What Did You Learn In School Today?

As Hoosiers anticipate the upcoming session of the General Assembly–an anticipation tinged with trepidation for many of us– we would do well to focus on the harms our Lords and Masters at the Statehouse intend to visit on public education this year.

This will be a budget year, and education is a huge part of that budget. I should note that, despite the pious concerns about taxes and spending voiced by Republican legislators each year, Indiana lawmakers have thrown millions of dollars into efforts to privatize education via the country’s largest voucher program, sending those dollars primarily to religious schools while routinely shortchanging the needs of our public schools.

According to the Indiana Capital Chronicle, the state is currently short 2300 teachers, a shortage undoubtedly exacerbated by inadequate pay levels and the legislature’s obvious disdain for the profession, demonstrated by its persistent efforts to dictate what can and cannot be taught in the classroom. In the upcoming session, a don’t say gay bill will be introduced, along with one purporting to keep Critical Race Theory out of the classroom. (The fact that actual CRT has never been in the classroom is irrelevant to the culture warriors, most of whom couldn’t tell you what it is if their lives depended on it.)

Classroom teachers and school board members I’ve talked to are exhausted by the constant assaults by Rightwing parents–the uninformed demands that they teach (or omit) certain materials,  efforts to ban books or remove them from school libraries, and hysterical accusations about education perceived to be “woke.” These high-decibel accusations are front-page news, despite the fact that–according to research–the great majority of Americans who actually have children in the public schools are satisfied with the education those children are receiving.

The harassment of teachers and school board members has little to do with what actually goes on in the nation’s classrooms; instead, it is one of the more visible battlefronts in the GOP’s culture war.

The linked study, done by Pew prior to the midterm elections, underscores the fundamentally partisan nature of the assault.

As the midterm election approaches, issues related to K-12 schools have become deeply polarized. Republican and Democratic parents of K-12 students have widely different views on what their children should learn at school about gender identity, slavery and other topics, according to a new Pew Research Center survey.

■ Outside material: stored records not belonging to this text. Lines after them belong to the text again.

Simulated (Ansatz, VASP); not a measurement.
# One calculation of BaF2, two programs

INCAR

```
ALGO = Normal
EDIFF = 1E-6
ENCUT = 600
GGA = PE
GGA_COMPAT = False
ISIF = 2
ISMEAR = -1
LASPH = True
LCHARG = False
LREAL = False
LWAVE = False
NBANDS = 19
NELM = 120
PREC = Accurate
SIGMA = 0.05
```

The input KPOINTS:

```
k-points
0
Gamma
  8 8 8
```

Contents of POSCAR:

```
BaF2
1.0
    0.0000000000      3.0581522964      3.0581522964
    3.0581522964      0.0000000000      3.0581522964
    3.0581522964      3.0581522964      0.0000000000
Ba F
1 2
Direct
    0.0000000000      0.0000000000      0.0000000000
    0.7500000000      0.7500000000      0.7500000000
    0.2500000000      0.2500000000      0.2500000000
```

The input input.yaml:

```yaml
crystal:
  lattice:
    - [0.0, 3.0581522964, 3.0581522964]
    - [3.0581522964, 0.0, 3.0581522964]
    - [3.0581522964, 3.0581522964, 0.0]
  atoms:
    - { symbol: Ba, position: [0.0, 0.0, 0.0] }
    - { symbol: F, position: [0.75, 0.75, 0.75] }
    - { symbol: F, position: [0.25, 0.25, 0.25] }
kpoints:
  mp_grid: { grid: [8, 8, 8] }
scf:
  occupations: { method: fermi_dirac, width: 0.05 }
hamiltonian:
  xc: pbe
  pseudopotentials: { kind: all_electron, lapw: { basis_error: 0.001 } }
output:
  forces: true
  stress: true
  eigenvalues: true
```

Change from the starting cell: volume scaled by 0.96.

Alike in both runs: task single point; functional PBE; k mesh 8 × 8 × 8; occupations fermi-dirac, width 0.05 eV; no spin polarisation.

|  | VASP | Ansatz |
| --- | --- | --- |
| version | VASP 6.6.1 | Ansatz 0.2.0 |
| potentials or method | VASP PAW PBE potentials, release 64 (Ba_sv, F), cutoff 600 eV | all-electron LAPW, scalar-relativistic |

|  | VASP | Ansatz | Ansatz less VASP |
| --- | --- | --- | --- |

They also offer different assessments of the influence parents, local school boards and other key players have on what public K-12 schools in their area are teaching. Republican parents with children in K-12 schools are about twice as likely as Democratic parents to say parents don’t have enough influence (44% vs. 23%, including those who lean to each party). And Republicans are more likely than Democrats to say school boards have too much influence (30% vs. 17%). These parents also differ over the amount of input they personally have when it comes to what their own children are learning in school.

At the same time, Republican and Democratic parents – including those with children in public schools – are equally likely to say they are extremely or very satisfied with the quality of the education their children are receiving (58% each) and that the teachers and administrators at their children’s schools have values that are similar to their own (54% each).

The large differences between what Republican and Democratic parents believe their children should learn are illuminating.

When it comes to what their children are learning in school, U.S. parents of K-12 students are divided over what they think their children should learn about gender identity: 31% say they would prefer that their children learn that whether someone is a boy or a girl is determined by the sex they were assigned at birth, and the same share say they’d rather their children learn that someone can be a boy or a girl even if that’s different from their sex at birth. A 37% plurality say their children shouldn’t learn about this in school.

There is also no consensus when it comes to what parents want their children to learn about slavery: 49% say they would prefer that their children learn that the legacy of slavery still affects the position of Black people in American society today, while a smaller but sizable share (42%) would prefer that their children learn that slavery is part of American history but doesn’t affect the position of Black people in American society today.

The self-appointed education experts in Indiana’s General Assembly should take note of another Pew finding: more parents say that state and federal governments have too much influence on what goes on in the classroom–and complain that teachers and principals don’t have enough.

Perhaps if legislators respected teachers–and compensated them accordingly–we wouldn’t be frantically searching for 2300 more of them.

Comments

Indiana Legislators Don’t Care What You Want…Or Don’t

The Indiana Capital Chronicle is one of a handful of new media sites trying to fill the dangerous void in news about local and state government. (As I frequently complain on this site, so-called “legacy media” like the Indianapolis Star have emptied their newsrooms of reporters as they’ve focused on cutting costs at the expense of real journalism. The result has been a news desert when it comes to informing citizens about their state and local governments.)

A recent column in The Capital Chronicle focused on what is perhaps the most annoying characteristic of Indiana’s General Assembly–its pursuit of legislation untethered to the needs or desires of Hoosier constituents.

As the columnist began;

My Christmas wish is pretty simple: I would like lawmakers to listen to what Hoosiers want. ALL Hoosiers, not just the loudest slice of their Republican constituents.

Poll after poll and survey after survey shows what Indiana residents are worried about, and what they aren’t.

Bellwether Research’s latest poll in early December surveyed 1,100 Hoosiers representing both the demographic and geographic layout of Indiana. It asked about their top priorities.

Wishes one and two were lowering health care costs and affordable housing, at 31% and 21% respectively….Next up was increasing K-12 education funding at 17%. Nothing after is in double digits

As Hoosier lawmakers prepare for the upcoming session, however, they are signaling their preoccupation with culture-war issues. Some are focusing on restricting dissemination of abortion pills through the mail; according to the polling, exactly 3% of Hoosiers care about restricting access to mailed abortion pills. (Quite the contrary: according to the article, the GOP’s own internal polling reveals that a solid majority supports abortion rights, and a survey by Ball State found that 56% of Hoosiers believe abortion should be legal in all or most cases.)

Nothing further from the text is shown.